Throughout the successive centuries, generations of vinegar producers have cared for the barrels: scrupulously inspecting them, maintaining them, preserving the purity of the woods.
During the many years in which Balsamic Vinegar ages in barrels, the typical flavors and aromas are released and the magic of balsamic is born.
Then there is the aging process,during which the characteristics of the product earn the optimum refinement.
The three phases occur in a series of barrels of different type of woods, and of decreasing and variable volumes. Each wood bestows a particular characteristic to the vinegar.
Chestnut, rich in tannins, is a wood of great elasticity, ideal for the creation of barrels. Over the years this wood becomes increasingly dark, thus contributing to the typical strong brown color of Balsamic Vinegar.
The Mulberry is a particularly porous wood. In the past it was often used in the country to breed silkworms. Today it is highly regarded for the production of balsamic vinegar because it promotes rapid evaporation, thus increasing the concentration of the liquid.
Clear in color, almost yellow, freshly prepared, with the passing of time, the wood acquires a typical dark reddish color.
Juniper is a resinous and durable substance; a precious wood due to its ability to transfer aromas and essences of great power.
The barrels made from this wood are increasingly hard to find and represent objects particularly valuable for a Balsamic Vinegar barrel collection.

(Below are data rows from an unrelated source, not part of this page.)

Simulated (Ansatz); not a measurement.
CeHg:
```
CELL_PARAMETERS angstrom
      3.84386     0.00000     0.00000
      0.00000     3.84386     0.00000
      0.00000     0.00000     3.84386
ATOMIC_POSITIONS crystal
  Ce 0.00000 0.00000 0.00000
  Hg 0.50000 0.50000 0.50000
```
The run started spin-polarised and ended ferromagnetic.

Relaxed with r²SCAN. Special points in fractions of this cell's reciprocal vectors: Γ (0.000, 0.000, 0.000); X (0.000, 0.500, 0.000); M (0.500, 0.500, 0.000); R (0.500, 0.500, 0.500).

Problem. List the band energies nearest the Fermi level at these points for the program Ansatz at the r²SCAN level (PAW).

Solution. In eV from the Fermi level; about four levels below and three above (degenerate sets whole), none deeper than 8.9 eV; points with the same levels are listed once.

Cherry, of superb quality in the area of Modena, is widely used and is of a pinkish color.
Extremely refined, with an aftertaste reminiscent of fruit, especially cherry, is able to emphasize the more sweet aromas of balsamic vinegar.
Oak is perhaps the most commonly used wood for the production of barrels. Oak Is considered particularly valuable in the accommodation of the already mature vinegar, releasing to the liquid an improved roundness and a typical vanilla scent.